Saturday, December 27, 2025

Divine Animals

D
ivine Egypt
 at the Metropolitan is a great exhibition in many respects. Aside from being a visual treat, the show is a good illustration of a bygone relationship between humans and animals which existed in early civilizations.

For the people of Ancient Egypt, the wild animals in their ecosystem – lions, crocodiles, hippos, snakes, scarab beetles, birds of prey – were closely tied to their religious beliefs, rituals, cosmic order, and sense of history. Their gods were strange hybrids of animal heads and human bodies, who supported and communicated with the pharaohs (mostly) but also with the ordinary populace. The divine presence related in equal measure to the world of humans and to the fauna, emphasizing the indelible connection between the two realms. 

Further centuries slowly eroded this relationship to the point of virtually complete separation by the start of the 19th century. The “marginalization of animals”, in the words of John Berger, corresponded to the opening of the first public zoos in European capitals. As animals disappeared from daily life, they became exotic species to be viewed in artificial displays.
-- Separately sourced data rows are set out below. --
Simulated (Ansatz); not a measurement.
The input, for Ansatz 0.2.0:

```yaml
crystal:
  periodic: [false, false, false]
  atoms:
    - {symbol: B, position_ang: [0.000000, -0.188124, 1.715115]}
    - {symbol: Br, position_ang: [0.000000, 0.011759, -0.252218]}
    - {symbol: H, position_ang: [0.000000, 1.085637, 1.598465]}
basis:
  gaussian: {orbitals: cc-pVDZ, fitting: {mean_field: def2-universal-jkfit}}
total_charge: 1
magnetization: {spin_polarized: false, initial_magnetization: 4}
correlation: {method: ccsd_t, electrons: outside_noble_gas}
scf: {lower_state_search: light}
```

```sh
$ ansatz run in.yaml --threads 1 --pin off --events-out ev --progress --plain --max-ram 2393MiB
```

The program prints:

Presently, there are signs of reviving an interspecies environmental consciousness. The writings of Emanuele Coccia, for example, affirm the continuity of all lifeforms, from humans to animals and even to plants, as parts of an interconnected form of life.  Paradigm shift of this kind needs to find support in children’s early education.  Why not start with toys that, like Egyptian divinities, merge nature’s creatures with the most artificial of figurines, the Barbie dolls?